We try to be just and virtuous people, but God knows the mind of the divine is mysterious and unknowable. And thus one evening in Lansing, Iowa He brought down His wrath upon us, perhaps because we had drunk two too many White Russians and did not even offer Him a cocktail.
We had retreated to the shelter of the shantyboat from the swarms of mosquitoes, but it was sweltering in the excruciatingly hot and perfectly still night. We took turns ineffectually shirtlessly fanning each other with a piece of cardboard we had in the boat. This was the first of the many signs and wonders we were to experience that night. We were hot and sweaty and so decided to visit a local bar which we hopped would have air conditioning.
We walked uptown to the Other Place, the one bar of the four or five in town that looked like it had a little life in it. It was blissfully cool. Even excessively so. I suggested that perhaps it doubled as a meat locker. The bartender was brusque bordering on hostile and grudgingly served us our beers. Clearly, He had hardened his heart against us. The other denizens of the bar seems to feel similar, though Hazel, as always, won friends who fed her cut up Slim-Jims. Slowly our saturated clothing froze to our bodies in the sub-arctic temperatures of the bar.
After a while we screwed up our courage and prepared to push out into the sweltering night. In the brief time we were in the bar, He had loosed his swarms upon the town. There were thick tornados of bugs swirling around every light. The corpses of dead bugs were an inch thick on the ground. These were mayflies, called “fishflies” locally. They hatch once a year, around this time. There are several species with their own timing variations, so periodically over a several week period, riverfront towns are deluged with mayflies.
Later people told us, “Oh, that ain’t nothin’. Last week they were piled 6 inches high all over town.” And while we were experiencing the plague, it wasn’t much of a consolation to know that the return of the mayflies to river communities, gone for so many decades, is a measure of the health of the river.

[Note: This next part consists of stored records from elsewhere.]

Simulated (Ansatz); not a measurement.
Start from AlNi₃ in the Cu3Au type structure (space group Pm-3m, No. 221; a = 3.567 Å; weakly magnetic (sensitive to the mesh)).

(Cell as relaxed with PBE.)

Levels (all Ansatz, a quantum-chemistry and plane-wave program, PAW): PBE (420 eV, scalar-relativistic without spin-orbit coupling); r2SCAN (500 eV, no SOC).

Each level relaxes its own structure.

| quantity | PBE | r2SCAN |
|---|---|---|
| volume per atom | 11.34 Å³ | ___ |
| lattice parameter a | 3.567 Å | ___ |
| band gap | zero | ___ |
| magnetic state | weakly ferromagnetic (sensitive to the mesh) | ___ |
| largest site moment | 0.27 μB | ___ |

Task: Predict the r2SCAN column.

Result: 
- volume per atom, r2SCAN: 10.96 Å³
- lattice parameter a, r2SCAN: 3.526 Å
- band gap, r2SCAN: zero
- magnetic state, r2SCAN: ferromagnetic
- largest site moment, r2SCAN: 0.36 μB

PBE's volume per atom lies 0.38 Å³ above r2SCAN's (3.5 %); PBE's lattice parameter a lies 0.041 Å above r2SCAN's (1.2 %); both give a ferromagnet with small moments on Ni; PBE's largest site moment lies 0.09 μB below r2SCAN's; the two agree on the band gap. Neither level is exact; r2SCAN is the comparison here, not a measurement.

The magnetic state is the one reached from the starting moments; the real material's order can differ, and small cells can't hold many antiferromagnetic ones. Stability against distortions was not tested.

We threaded our way through town, sticking to dark streets and trying to avoid the creepy bug vortices.
By the time we made it back to the boat, the town officials had scrambled an emergency blackout. One by one, the lights of the harbor, the streetlights, and the lights on Lansing’s historic bridge winked out.
We went to bed (after another round of fanning) sleeping fitfully and sweating profusely. But He was not done with us. Oh no.
We woke up at 3am to a cataclysmic wind. Gusts were threatening to rip the roof off of the boat. Sheet metal was rattling violently. The shantyboat was bucking to and fro. And soon the wind whipped up waves across the long reach. Big waves. Scary waves. We began to dart around, battening the things that were sliding around the cabin. We had to remove the lanterns violently swinging against the walls outside. It took an effort just to get outside with the door trying to wrench from my grip. I had to walk hand over hand on the pitching and heaving deck.
We remembered the Donboat which was being swamped by the giant waves. The rain was beginning to fall and we were getting soaked. We pulled and heaved at the Donboat until we finally got it up on the dock, hoping that would be enough to keep it safe. By this time the rain was coming down in sheets with a sky full of lightening. we retreated to the relative safety of the cabin.
Outside, the storm raged. The waves battered the boat from below and the rain from above. Lightening shattered the sky. Inside, we held on to stationary supports and were careful not to touch the sheet metal roof through the long night.
Perhaps He was testing us, or perhaps He sent His plagues to return us to the Righteous Path. Or perhaps we will never understand the mind of the infinite and our night of tribulations will remain a mystery. In any case, we were no longer heedless of His wrath.